Household batteries will be key to UK’s new energy strategy

26th July 2017 | Residential Energy

Batteries and renewable power sources are on the verge of bringing about an “epochal transformation” of the UK that could make energy clean, abundant and very cheap, according to a cabinet minister. As the government unveiled plans for a more flexible energy system and £246m of funding for battery research, Greg Clark told the Guardian that a smarter grid would “radically” bring down bills.

“Energy, for the last 100 years, for good reasons, we’ve rationed the consumption of [because] it’s been very expensive and environmentally-damaging to consume fossil fuels. [But] given the possibilities we are on the cusp of at the moment, we might move to a world where energy is clean and abundant,” said the business secretary.

Storing intermittent renewable power in batteries so it was ready when the grid needed it would bring down costs for everyone, including vulnerable and low income energy consumers, he said.

“If only we can capture if [power form the sun and wind] then we can go from energy being a worrying cost to people, to being, if not free, then very cheap,” Clark said, speaking in Birmingham on Monday as he put energy at the centre of the government’s industrial strategy.

Renewables have grown from almost nothing a decade ago to supplying more than a quarter of the UK’s power today, and are expected to increase their share further as costs fall and reach subsidy-free levels.

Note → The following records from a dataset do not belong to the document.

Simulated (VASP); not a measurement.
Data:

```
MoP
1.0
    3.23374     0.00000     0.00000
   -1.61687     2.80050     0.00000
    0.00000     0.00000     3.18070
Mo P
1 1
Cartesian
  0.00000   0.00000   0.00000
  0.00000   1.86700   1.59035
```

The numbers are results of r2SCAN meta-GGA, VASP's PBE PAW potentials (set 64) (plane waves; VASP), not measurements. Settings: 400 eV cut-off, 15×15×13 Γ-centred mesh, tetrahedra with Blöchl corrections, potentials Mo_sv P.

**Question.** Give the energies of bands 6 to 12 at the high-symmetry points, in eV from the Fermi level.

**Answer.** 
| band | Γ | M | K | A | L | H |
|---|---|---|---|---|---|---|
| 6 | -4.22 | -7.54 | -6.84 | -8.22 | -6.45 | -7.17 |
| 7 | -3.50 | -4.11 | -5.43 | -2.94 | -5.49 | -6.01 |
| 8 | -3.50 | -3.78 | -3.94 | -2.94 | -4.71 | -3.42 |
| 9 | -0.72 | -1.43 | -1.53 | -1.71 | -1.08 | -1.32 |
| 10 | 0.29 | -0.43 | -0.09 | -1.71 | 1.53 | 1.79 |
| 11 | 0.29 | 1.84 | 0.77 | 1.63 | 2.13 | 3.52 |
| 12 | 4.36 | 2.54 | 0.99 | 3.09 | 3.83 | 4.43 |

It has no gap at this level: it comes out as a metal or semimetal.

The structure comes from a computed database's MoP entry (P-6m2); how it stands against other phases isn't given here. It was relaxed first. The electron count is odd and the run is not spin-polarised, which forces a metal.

But the variable nature of wind and solar power generation means that local energy networks and the National Grid need more flexibility to cope with those fluctuations. Batteries, and the ability for energy firms to automatically reduce electricity demand from willing businesses and households, are at the heart of a plan published by government and Ofgem.

Ofgem said using technology to flatten out peak demand and avoiding the cost for reinforcements to energy networks would save consumers £17bn-£40bn by 2050. The regulator said that the 29 changes to energy regulation announced on Monday, which will come in over the next 18 months, would also encourage new, tech-savvy entrants into the energy market.